As noted before, the Druids of Ireland were members of the Aes Dana, and as so were given the special privileges noted above. Also, the druids and filí were often supported by the aristocrats who solicited their service. In the Táin Bó Cuailgne, there is a druid named Cathbad, who is in the service of Culainn. Many other stories tell of druids hired by the kings (or chieftains) of old Ireland. Unlike the bards who wandered, many the druids and filí were more or less stationary, living either in their own homes or in those of another.
The Sacred Kingship
There was one position in Celtic society which stood between the warriors and the men of art. This position was the king, and a king had to be perfect in every way. Kings were ritually married to the land and it was believed that an abuse of power would make Eire (the land-goddess) hostile. Such hostilities could, in the Celtic mind lead to droughts and plagues. The connection was so important that if a drought or a plague occurred, the king was sacrificed to supplicate the land. Boudicca was the queen of the Iceni, in what is now England at the time of the Claudian invasions. For her actions, the Roman soldiers raped her daughters. Swearing bloody vengeance, she rose and raised a massive army which nearly had the capacity to remove the Romans from Britain. Her army numbered as much as eighty thousand strong by some estimates and it was sufficient to slaughter one of the three Roman legions in Britain. Before battle, it is said that she released a hare, making prayers to the goddess of victory, to divine the results of battle. Because of her strong influence and her priestly rituals, Anne Ross has speculated that she must have been a druidess. However, as a semi-divine figure, as an intermediary between the gods and the people, she was a typical Celtic queen.

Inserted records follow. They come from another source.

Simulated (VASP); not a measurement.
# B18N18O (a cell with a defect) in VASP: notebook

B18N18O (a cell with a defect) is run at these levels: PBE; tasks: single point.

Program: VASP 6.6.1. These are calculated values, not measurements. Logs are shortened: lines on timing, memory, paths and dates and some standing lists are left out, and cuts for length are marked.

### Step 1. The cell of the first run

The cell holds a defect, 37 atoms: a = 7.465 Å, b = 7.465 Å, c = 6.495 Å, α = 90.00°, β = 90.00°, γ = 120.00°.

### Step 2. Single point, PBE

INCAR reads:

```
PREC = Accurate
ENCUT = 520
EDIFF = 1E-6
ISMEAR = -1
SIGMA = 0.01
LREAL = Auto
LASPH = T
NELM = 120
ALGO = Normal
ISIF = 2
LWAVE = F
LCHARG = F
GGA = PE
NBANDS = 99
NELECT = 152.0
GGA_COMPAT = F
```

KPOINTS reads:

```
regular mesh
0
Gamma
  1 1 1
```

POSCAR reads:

Two more pieces of evidence point toward a divine position of kingship: speculations regarding Boudicca, and medieval attitudes toward kingship in Scotland. In both of these cases, there is evidence that the monarchs were considered to have divine wisdom and power.
In medieval Scotland, the king was still considered to be of great spiritual leadership. A Scottish king was not answerable to any man and had only to answer to god for his actions. A monarchs word was law, sacred law, for he was the intermediary to the divine. Similarly, an Irish king was allowed seven colors on his cloak, more than anyone else except the Ollamh, who was his equal. As the color scheme is based in socio-religious scale, this makes the kings the true leaders.
Caesar also seems to have noted an interesting piece of data. He notes that anyone in public office was required to have training at the hands of the druids. Presumably this training included the metaphysical and even, perhaps, magical. If Boudicca was, in fact, doing divination and prophesy, then she must have had some esoteric training from the druids.
If the kings were then the religious heads in ancient Ireland and Britain, then the druids were not. The druids often appear as advisors and physicians to the kings in the Irish legends, but never as leaders themselves.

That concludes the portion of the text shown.